Markets Manifest the Systemic Breakdown Collapse
On “‘Black Monday’: Hundreds of Billions Wiped Off World Stock Markets in Worst Plunge since 2008,” headlined the London Irish Independent.
Asian stock markets fell by 6-8%; Europe’s by 4-6%; the Wall Street exchanges by just under 4%, or almost 600 points; Mideast markets plunged even more steeply; Brazil’s Bovespa exchange lost 6%.
The commodity collapse accelerated. West Texas crude oil is below $39/barrel. Bloomberg’s Commodity Price Index of 22 commodities is falling at 2-3%/week, according to Bloomberg News Aug. 24, and is now at 1998 crisis levels. That index has dropped by 51% since the end of 2013 as economic growth disappeared in trans-Atlantic, then in Russia and Brazil; but the drop is clearly accelerating this Summer. It was the trigger in Spring-Summer 2008 for the bank blowout of the Autumn.

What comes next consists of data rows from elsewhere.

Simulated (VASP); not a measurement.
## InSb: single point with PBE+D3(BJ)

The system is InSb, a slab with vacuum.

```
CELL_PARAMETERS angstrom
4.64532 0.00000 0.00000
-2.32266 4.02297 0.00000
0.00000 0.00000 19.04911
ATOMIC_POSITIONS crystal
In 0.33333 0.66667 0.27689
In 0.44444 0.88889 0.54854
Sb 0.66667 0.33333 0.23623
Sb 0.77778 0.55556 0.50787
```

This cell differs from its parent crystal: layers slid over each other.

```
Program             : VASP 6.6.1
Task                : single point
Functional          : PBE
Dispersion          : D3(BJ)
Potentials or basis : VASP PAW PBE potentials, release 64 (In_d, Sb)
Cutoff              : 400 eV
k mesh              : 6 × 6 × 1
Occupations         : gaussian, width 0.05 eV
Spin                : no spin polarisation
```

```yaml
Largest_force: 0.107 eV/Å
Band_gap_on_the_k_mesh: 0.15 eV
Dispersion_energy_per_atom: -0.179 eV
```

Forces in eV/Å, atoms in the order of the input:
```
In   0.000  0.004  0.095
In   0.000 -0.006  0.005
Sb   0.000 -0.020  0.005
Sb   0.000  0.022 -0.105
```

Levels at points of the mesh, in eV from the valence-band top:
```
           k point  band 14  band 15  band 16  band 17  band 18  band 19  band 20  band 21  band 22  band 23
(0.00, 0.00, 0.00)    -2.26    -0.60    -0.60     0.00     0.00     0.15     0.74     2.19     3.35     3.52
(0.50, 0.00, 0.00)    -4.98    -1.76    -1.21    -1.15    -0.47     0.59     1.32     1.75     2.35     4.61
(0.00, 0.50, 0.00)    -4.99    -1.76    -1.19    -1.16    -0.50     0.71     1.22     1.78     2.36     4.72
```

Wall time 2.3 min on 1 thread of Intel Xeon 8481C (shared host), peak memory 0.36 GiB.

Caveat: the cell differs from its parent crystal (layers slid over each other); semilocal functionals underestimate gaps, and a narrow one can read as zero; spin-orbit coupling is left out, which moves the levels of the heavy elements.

One of the largest categories of corporate debt has gone “underwater” in the crash. The larger U.S. corporations have borrowed $1 trillion/year since 2013, overwhelmingly (90-95%) for the purpose of buying their own stocks, or other company’s stocks in takeovers. The markets’ plunge has now pushed that several trillion in corporate debt into hundreds of billions in unrealized losses, which will expand further.
Credit default spreads for major banks widened in an accelerating way, indicating “counterparty risk” — their assets are bad. The high-yield bond spread (the difference between corporate/muni bonds and junk bonds, mainly in energy) zoomed up through 5%.
Wall Street banks were plunging faster than the market. On Aug. 20-21 combined, Citigroup shares lost 6.06%; JPMorgan Chase 6.01%; BOA 7.95%.
World trade shipping rates are in collapse, having fallen 60% in three weeks and 27% in the last week alone, to $467/TEU on the Shanghai Containerized Shipping Index. About $800-1,000/TEU is a profitable level.